Because they’d established residency in Guam, they were also not able to cast absentee ballots in Hawaii (or in Washington, where they are originally from and still own property). Her husband had moved from active-duty military to a civilian job working for the military, so she was no longer protected by federal laws that help service members and their families vote or that lend specific help to those living abroad.

Since Guam is a U.S. territory, they aren’t living “abroad” at all. They now fall into the squishy category that the millions of Americans in these territories fall into: They are U.S. citizens whose voting rights are significantly different (read: less) than any voter living in the 50 states. While the territories each elect a nonvoting member of the House of Representatives, they have no representation in the Senate. And while they hold presidential primaries, based on party rules, they have no representation in the Electoral College. Their votes for the federal offices are, more or less, seen as symbolic.

It’s notable that at a time when the voting discourse is currently dominated by the nonexistent problem of noncitizens voting, there’s much less interest in the problem of citizens who are denied the right to vote.

Karen Ziemer, the new Guam resident we heard from, said she realizes her problem is not unique. She’s offended on behalf of the people of her new home. One out of every eight Guam residents has served in the military — the highest rate anywhere in the United States, territory or otherwise. (The military owns about a third of the territory.) And yet veterans on Guam, who make up a significant portion of the island’s 175,000 people, can’t cast ballots in federal elections.

“You would think that if anyone had the desire, even the right, to vote for commander in chief, it would be people who live on Guam,” Ziemer said. “And they can’t.”

The situation strikes Ziemer as surreal. While her husband is no longer on active duty, he still works for the military, and many of their friends there are military-affiliated and cast absentee ballots elsewhere with the help of the federal government. A few days ago, she said, she went to a wine tasting with a group of active-duty spouses, “and I was sitting there thinking ‘They can all vote, and I can’t.’”

In 2020, several former Hawaii residents who had relocated to Guam, the U.S. Virgin Islands, Puerto Rico and American Samoa filed a lawsuit, arguing they had been “disenfranchised and relegated to a status as second-class citizens in ways they would not have been had they moved to anywhere else on Earth.” They took issue with both the federal law governing overseas voting, and a specific law in Hawaii that dictates how such ballots are handled there.

“Indeed, even if they resided in Antarctica — or left Earth entirely to work at the International Space Station — they would still be permitted to vote for President and voting members of Congress in federal elections,” their complaint read.

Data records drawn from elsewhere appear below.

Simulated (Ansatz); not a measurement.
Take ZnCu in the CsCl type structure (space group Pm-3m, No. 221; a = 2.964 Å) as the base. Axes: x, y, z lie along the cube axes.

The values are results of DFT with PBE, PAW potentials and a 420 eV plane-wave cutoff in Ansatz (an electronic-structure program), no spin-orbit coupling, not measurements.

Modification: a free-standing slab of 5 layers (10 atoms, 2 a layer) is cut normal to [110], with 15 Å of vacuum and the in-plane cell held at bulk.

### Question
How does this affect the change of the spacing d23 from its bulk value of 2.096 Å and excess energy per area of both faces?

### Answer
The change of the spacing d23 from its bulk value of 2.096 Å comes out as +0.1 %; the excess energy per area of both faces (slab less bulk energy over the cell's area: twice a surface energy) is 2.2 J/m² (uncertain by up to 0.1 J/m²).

The 9th U.S. Circuit Court, which heard oral arguments this year, didn’t buy it, upholding a lower court’s ruling.

Federal laws that govern how U.S. citizens abroad can vote do discriminate based on where those former residents move, the court ruled, but there are aspects of the relationship between the United States and the relevant territories that “conceivably justify” the differing treatment. Hawaii could reasonably conclude, they write, that allowing people who do not live there or plan to return to vote absentee would unfairly dilute the votes of its own residents.

In the same way Ziemer was surprised by the sudden loss of her federal voting rights, it is probably surprising to many of you that there are millions of U.S. citizens living in these territories whose voting rights in presidential races are reduced to what are essentially straw polls. But it highlights something that we’ve talked about before in this newsletter and in our coverage: The Constitution does not explicitly guarantee a right to vote.

As Neil Weare — a civil rights attorney with special focus on the U.S. territories — wrote in a recent law review article, the unequal treatment of Americans in these areas “is admittedly part of the constitutional structure established at our nation’s founding.”

This has been controversial since, essentially, the time the Constitution was written. Every few years the issue flares up again: John Oliver did a segment on it in 2015, and in 2016 Sen. Elizabeth Warren held some hearings about it. Presidential candidates are often asked about it, and former presidents Obama and Trump expressed some support for changing it.

“It seems as though a legislative fix should be in order,” Ziemer says.

But, she adds, “it affects so few people I doubt very much it is on anyone’s list of priorities. And, bonus, because I am here, I do not even have a legislative representative who could help!”